7.1.1.5 Named Segments

A named terminal symbol segment is a name followed by ‘:’ followed by a sequence of terminal symbols, terminal symbol placeholders, and terminal symbol classes. The name can contain digits, English letters, and ‘_’ and must begin with an English letter or ‘_’.

Example:

response_a: . . . .

The name can serve for descriptive purposes or for the identification of a sequence of terminal symbols, terminal symbol placeholders, and terminal symbol classes in a grammar.
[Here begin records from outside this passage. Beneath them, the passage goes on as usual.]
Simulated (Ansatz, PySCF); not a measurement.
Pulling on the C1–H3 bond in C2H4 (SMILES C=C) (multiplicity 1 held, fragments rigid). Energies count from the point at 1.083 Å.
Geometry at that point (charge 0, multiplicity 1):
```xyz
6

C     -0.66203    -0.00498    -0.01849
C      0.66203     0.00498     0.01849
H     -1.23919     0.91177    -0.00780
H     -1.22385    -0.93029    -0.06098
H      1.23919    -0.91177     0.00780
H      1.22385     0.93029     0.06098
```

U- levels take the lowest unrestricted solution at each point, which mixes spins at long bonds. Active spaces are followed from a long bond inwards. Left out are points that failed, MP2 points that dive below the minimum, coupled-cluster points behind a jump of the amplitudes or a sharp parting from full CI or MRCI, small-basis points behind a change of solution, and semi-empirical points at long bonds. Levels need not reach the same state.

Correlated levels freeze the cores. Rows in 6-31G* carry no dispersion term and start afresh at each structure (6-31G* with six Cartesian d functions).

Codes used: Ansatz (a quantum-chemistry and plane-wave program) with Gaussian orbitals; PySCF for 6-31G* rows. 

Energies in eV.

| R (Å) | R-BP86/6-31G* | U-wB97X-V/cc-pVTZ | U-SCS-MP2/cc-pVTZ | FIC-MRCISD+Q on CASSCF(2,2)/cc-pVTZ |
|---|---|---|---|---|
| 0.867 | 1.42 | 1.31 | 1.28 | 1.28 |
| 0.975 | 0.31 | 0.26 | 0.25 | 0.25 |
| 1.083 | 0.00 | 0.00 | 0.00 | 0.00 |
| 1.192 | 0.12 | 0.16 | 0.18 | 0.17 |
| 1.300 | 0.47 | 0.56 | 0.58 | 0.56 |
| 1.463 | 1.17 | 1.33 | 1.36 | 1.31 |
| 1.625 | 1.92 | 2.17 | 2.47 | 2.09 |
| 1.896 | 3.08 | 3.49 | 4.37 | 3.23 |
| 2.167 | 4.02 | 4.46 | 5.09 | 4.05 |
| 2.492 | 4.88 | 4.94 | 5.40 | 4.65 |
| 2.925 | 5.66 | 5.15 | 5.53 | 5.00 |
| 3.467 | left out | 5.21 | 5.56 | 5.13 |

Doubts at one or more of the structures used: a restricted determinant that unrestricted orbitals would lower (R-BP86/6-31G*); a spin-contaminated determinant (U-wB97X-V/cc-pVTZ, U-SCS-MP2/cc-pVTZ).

Alternatively, the name can serve as the left-hand side of PCFG productions for read instances of named terminal symbol segments. Using the name as the left-hand side makes sense when multiple named terminal symbol segments have the same name. Multiple named terminal symbol segments can have the same name if they have the same length counted in terminal symbols.

Example

A grammar contains the named terminal symbol segment

position: "above" . .

in one production and the named terminal symbol segment

position: "below" . .

in another production.

Suppose that while parsing a training terminal symbol sequence, the first named terminal symbol segment consumed the two terminal symbol sequences

above the line
above the circle

and the second named terminal symbol segment consumed the two terminal symbol sequences

below the plane
below the sphere

A PCFG generated for the parsed terminal symbol sequence would contain the following definition of the nonterminal symbol:

position: "above" "the" "line"
        | "above" "the" "circle"
        | "below" "the" "plane"
        | "below" "the" "sphere"
;

Note: a bottom-up template grammar uses named terminal symbol segments to associate nonterminal symbols of a source PCFG with sequences of terminal symbols, terminal symbol placeholders, and terminal symbol classes. The productions of a source PCFG with the nonterminal symbols at the left-hand side have terminal symbol sequences at the right-hand side.